Originally published as an editorial in the Orlando Sentinel on December 31, 2013.
Healthy democracies demand elections that are secure, trusted, and corruption free. The problem comes with the government setting a voting requirement that the government is unwilling, or unable, to help its most vulnerable citizens meet. Across the U.S. states are increasingly requiring state-issued photo ID to vote. For the longest time, I thought this was a reasonable request. Everyone has a driver’s license, right?
Actually, no. The cost and proof standards of a state-issued ID are more than the poor can reasonably handle. Since 9-11 more supporting documents are required to prove one’s identity in order to obtain such a state ID. Did you know that Florida law once allowed a family Bible, or a friendship with the clerk to be enough verification to issue an ID? No longer. Today in Florida you need $31, a certified birth certificate, proof of social security number, and proof of address. Doable for me; impossible for tens of thousands who would then be unable to vote for their mayor, congressman, or governor were Florida to adopt such voter ID standards.

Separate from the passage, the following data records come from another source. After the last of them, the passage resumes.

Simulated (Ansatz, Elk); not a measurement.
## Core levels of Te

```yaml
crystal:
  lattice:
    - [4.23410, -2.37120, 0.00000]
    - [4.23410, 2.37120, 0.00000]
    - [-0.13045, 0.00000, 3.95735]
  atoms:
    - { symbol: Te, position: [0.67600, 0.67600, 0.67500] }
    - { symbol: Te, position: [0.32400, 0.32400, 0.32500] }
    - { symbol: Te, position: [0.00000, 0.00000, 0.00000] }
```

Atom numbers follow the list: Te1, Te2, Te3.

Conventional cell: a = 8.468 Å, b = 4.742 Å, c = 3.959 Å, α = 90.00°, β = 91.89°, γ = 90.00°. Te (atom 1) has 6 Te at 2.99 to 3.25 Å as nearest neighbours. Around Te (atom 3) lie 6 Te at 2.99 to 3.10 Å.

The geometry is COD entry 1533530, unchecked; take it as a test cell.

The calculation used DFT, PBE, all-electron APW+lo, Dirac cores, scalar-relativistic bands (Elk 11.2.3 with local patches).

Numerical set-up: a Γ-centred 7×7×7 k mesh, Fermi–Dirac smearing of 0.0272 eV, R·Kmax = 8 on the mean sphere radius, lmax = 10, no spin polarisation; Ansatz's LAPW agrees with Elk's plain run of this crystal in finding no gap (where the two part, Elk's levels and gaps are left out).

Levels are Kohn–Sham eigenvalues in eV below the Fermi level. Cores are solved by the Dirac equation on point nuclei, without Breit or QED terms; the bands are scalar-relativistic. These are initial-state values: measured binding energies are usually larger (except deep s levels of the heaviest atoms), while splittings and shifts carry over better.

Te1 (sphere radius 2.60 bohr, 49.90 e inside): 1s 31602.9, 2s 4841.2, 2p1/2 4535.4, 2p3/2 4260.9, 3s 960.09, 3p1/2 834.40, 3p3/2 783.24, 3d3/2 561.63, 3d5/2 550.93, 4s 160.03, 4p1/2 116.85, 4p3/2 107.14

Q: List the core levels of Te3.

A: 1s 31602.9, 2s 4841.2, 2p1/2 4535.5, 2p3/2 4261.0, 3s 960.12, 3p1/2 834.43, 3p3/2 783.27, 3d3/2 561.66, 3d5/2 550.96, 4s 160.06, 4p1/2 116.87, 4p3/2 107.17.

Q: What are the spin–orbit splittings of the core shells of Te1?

The cry goes out that citizens are being denied their rights because the barriers to getting a state-issued ID, in the name of security and immigration control, begin to bring to mind the literacy tests of ages past. When a state won’t assist with providing the very ID they require to vote, what do you do? You look to an organization like IDignity.
IDignity is a smart, strategic, and faith based organization doing what most government agencies cannot or will not do. After five years of diligent outreach in Orlando, IDignity has corralled our local government agencies to meet the tremendous identification demand. Six of our last eight monthly events have not turned any clients away. In the last three years not one homeless man or woman in Central Florida has died as a John or Jane Doe. IDignity is now turning more attention to other hidden pockets of our population in need of identification assistance: foster children, homebound elderly, victims of domestic abuse, the incarcerated, and the mentally disabled.
Resonate with this holiday season of giving, IDignity is now empowering other communities to solve these issues for themselves. Besides three Central Florida satellites, we are working with leaders in Miami and Houston. Recent grants from national foundations, and thankfully Bank of America, will make 2014 and beyond years of great potential and growth for us.
IDignity holds a unique position providing a non-political, non-governmental contribution to the Voter ID debate. As the complexity and ferocity of Voter ID issues only increase in coming years, be mindful that a Central Florida effort has a part of the answer for the nation.
Dr. Case Thorp is outgoing, founding president of the IDignity Board of Directors, and the Associate Pastor for Mission & Evangelism at First Presbyterian Church of Orlando.